For whatever reason, I got started reading basketball stories three years old last night. I really don’t know why, but nevertheless, most were pretty fascinating to look over. And if you remember, three years ago, a guy just completed his freshman year at Texas and was just drafted into the NBA. So this Kevin Durant guy was having a number of stories written about him.
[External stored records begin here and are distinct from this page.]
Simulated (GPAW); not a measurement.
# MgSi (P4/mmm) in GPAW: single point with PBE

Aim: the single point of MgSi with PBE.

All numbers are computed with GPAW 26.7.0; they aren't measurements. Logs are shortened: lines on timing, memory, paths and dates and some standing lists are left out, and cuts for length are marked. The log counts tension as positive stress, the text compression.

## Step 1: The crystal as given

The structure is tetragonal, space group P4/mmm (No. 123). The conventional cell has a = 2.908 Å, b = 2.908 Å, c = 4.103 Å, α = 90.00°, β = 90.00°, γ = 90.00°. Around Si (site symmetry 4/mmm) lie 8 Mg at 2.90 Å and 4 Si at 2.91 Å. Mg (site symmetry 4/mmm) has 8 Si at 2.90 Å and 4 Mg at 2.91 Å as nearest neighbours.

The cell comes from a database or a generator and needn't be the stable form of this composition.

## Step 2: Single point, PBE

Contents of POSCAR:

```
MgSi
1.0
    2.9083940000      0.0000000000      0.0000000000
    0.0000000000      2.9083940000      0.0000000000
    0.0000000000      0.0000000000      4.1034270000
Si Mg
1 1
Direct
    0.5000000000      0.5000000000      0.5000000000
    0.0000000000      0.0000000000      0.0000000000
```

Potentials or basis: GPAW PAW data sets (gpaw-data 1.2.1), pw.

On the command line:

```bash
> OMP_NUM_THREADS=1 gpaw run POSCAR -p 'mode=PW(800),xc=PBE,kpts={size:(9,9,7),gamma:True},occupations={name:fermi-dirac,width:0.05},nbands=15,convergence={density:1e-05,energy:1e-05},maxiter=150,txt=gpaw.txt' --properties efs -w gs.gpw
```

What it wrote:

A lot of it was the “Oden or Durant?” stuff, which is interesting to see how many people actually favored Durant over Oden (most try and say the consensus was Oden, but a good number of people liked KD), but this one feature in particular from the Austin American-Statesman gave a little peep into the player we see today. One paragraph really stands out:

The coach put him through shooting drills,  passing drills and  dribbling drills. An AAU official walked in one day  and found Durant in  the gym, running and dribbling up and down the  scuffed-up court with  baby-blue three-point lines, making layups. No  one else was around.  Durant’s grandmother brought supper to him at the  activity center. He  ate a bite or two, left the plate and sauntered  back to the bin of old,  smoothed balls. Durant did his homework in the  study room, napped behind  a curtain in the gym and practiced until past  dark. Brown gave Durant a  quotation to remember: Hard work beats talent when talent fails to work hard. He made Durant write it 200 times on a piece of notebook paper.

Then if you remember KD’s draft night during his interview with Stuart Scott, he talked about that same quote and hammered home the point: work hard. We know this about Durant now, but it’s more interesting to see how people really knew it about him three years ago. With a lot of players, it’s just lip service to talk about hard work. With KD, it was the truth.